Taking this a step further, publishing this backlog prominently on large screens can be a highly effective way to share information with all members of the value stream, maximising the flow of information and therefore maximising the pace at which value can be delivered to customers.
Standardisation
If you want low risk releases you must standardise your dev, QA and production environments.
If you want your development team to work efficiently you must provide them with standardised infrastructure that works.
In days gone by it was not uncommon for developers to begin a new project by installing a load of new software on their workstation, spending a few days of trial and error trying to get all of the software to run without error and then finally starting to cut some code.
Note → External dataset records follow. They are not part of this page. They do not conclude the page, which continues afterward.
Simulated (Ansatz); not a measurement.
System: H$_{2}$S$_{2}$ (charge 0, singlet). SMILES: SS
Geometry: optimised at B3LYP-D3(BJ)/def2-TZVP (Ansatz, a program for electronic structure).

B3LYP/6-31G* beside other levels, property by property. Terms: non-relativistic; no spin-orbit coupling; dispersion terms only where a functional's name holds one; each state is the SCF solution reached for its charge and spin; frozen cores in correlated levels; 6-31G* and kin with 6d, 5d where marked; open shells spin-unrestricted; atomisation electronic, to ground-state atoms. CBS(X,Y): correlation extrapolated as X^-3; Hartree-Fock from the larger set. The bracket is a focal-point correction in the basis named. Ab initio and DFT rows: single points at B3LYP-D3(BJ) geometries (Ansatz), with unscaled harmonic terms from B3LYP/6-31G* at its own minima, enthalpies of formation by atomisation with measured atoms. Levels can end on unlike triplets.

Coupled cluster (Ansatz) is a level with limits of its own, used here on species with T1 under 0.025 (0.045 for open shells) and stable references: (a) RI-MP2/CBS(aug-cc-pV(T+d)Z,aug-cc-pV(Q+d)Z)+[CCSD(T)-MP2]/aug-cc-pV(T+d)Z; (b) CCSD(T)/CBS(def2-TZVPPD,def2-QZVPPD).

That approach does not scale and will cause release headaches. You are almost guaranteed that every developer environment runs different software versions, different configurations and different workarounds to fix up the inevitable installation problems.
The result is a volatile IT landscape that causes unpredictability at release time because code has not been tested in an environment that matches the QA and Production environments.
Standardise your infrastructure by turning it into code and versioning it. Server configurations can be handled by tools such as Kubernetes, Docker, Puppet, Chef and Ansible, which allow teams to create code based configuration profiles that can be used, self service, on demand by all team members.
That means developers can spin up exactly the same environments, using exactly the same tools that IT Ops use to manage the QA and Production environments.
Now your releases are lower risk because unknown differences have been eliminated and your developers can work more efficiently because they no longer need to worry about configuring systems that can contain many different software packages.
Deployment Pipeline
Your deployment pipeline will bring consistency, pace and robustness to your release processes by automating steps that can be time consuming or prone to human error.
Having standardised your infrastructure and made it available on demand your deployment pipeline is now able to spin up all of the needed infrastructure in response to a developer checking in some code to the Git repository.
Once the infrastructure is live the most recent copy of the code base can be deployed to it and if needed a relevant data set can be used to populate any relevant data stores.
Now before deploying into live it is possible for you to confirm that your software runs without errors in a production-like environment.
Automated Tests
A key part of verifying that your software will run as expected in a production-like environment is having a suite of automated tests that can be run on demand to verify that your code behaves as expected. It is important that your suite of tests is effective and you should be careful to avoid these traps:
- Tests that produce false positives, alerting the team to errors that are not actually present
- Tests that hinder productivity because they add no real value yet add creation and maintenance overhead
It takes time and therefore money to create automated tests, however, each time you need to release an updated version of your software the automated tests are repaying you. They will guard against buggy code being introduced into Production, they will prevent regression bugs, they will prevent errors due to unchanged code objecting to a new and invalid invocation.
With sufficient automation testing no longer waits until the end of the process. Rather it happens as early and as often as possible.
- Unit tests - executed by developers on their workstations to test individual methods and classes in isolation. Other services are typically "mocked out" to remove dependencies and to ensure that tests complete quickly. Unit tests should be executed frequently, therefore any slow running tests will impair productivity and risk developers not running tests as often as they should.
- Acceptance tests - these are tests written from the business perspective used to test that the software as a whole will behave as the business intends. These tests are typically written in the "Given-When-Then" style that can also serve as an excellent source of system documentation. These tests are typically slower running and are executed after a developer commits code, orchestrated by the deployment pipeline.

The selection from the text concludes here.